The punch 10 and blank holder 30 are configured to be movable relative to the die 20 and pad 40 in the press direction P. In the press forming apparatus 100, the punch 10 and blank holder 30 may be moved in the press direction P by a drive mechanism (not shown) such as a fluid pressure cylinder, or the die 20 and pad 40 may be moved in the press direction P. The blank holder 30 is movable relative to the punch 10 in the press direction P by a drive mechanism (not shown) such as a cushion. Although not particularly limited, the press direction P is, for example, a vertical direction.

FIG. 2 is a cross-sectional view of the press forming apparatus 100 shown in FIG. 1. The cross-sectional view of the press forming apparatus 100 is a cross-section of the press forming apparatus 100 cut along a plane perpendicular to the longitudinal direction of the punch 10. The direction perpendicular to the press direction P on the cross-sectional view of the press forming apparatus 100 is called the width direction of the press forming apparatus 100. For ease of explanation, FIG. 2 shows only one side of the center line CL in the width direction of the cross-sectional view of the press forming apparatus 100.

Referring to FIG. 2, the punch 10 includes a punch top surface 11, a punch shoulder 12, and a punch side surface 13.

The punch top surface 11 is a surface that intersects with the press direction P. In a cross-sectional view of the press forming apparatus 100, the punch top surface 11 extends substantially in the width direction. The punch shoulder 12 is continuous with the punch top surface 11. In a cross-sectional view of the press forming apparatus 100, the punch shoulder 12 has, for example, a substantially arc shape. The punch side surface 13 is continuous with the punch shoulder 12 on the opposite side of the punch top surface 11. The punch side surface 13 is connected to the punch top surface 11 via the punch shoulder 12. In a cross-sectional view of the press forming apparatus 100, the punch side surface 13 extends from the punch shoulder 12 substantially in the press direction P. In a cross-sectional view of the press forming apparatus 100, the punch side surface 13 may be parallel to the press direction P or may be inclined with respect to the press direction P.

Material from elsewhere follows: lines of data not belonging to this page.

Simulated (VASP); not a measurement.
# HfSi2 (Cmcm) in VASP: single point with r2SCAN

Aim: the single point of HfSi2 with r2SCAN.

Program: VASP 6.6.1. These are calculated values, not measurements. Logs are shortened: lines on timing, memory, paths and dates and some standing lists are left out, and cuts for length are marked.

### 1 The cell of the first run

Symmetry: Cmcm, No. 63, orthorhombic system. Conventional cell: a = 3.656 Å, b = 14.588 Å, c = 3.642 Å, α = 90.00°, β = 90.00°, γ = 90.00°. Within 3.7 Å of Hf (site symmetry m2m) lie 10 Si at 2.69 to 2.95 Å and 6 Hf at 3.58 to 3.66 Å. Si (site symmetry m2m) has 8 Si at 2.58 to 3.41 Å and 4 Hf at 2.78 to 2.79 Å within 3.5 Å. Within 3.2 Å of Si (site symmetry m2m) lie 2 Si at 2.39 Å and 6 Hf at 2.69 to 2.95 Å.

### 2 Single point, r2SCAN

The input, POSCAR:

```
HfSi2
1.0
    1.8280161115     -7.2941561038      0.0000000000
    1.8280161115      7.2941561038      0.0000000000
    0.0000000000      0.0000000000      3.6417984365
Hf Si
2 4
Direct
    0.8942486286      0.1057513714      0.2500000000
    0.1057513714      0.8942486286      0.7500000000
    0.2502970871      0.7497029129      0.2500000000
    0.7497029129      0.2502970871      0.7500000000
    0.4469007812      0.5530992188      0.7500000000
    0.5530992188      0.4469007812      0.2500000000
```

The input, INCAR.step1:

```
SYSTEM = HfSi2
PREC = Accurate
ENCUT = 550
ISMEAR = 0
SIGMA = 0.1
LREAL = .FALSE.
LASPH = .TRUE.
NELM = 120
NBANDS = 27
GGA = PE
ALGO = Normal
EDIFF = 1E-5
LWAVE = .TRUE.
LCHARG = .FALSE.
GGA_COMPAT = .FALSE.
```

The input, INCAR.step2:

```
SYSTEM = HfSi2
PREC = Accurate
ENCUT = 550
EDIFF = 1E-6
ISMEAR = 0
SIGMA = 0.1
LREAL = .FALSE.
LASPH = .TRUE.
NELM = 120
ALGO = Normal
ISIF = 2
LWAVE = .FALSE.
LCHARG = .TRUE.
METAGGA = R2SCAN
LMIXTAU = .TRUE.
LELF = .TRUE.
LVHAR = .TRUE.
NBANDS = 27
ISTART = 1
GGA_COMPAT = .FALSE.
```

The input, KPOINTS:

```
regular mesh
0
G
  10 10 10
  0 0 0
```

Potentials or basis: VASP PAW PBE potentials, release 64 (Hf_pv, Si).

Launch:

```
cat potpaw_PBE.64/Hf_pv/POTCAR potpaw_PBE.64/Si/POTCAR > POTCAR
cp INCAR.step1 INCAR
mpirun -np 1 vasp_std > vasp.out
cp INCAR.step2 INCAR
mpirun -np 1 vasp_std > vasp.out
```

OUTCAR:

The die 20 includes a pressing surface 21, a die shoulder 22, and a die side surface 23. The pressing surface 21 is a surface for pressing the blank together with the blank holder 30 during press forming. The pressing surface 21 intersects with the press direction P. The die shoulder 22 is continuous with the end of the pressing surface 21 on the punch 10 side in a cross-sectional view of the press forming apparatus 100. The die shoulder 22 has, for example, a substantially arc shape in a cross-sectional view of the press forming apparatus 100. The die side surface 23 is connected to the pressing surface 21 via the die shoulder 22. In a cross-sectional view of the press forming apparatus 100, the die side surface 23 extends from the die shoulder 22 substantially in the press direction P. The die side surface 23 has a shape corresponding to the punch side surface 13.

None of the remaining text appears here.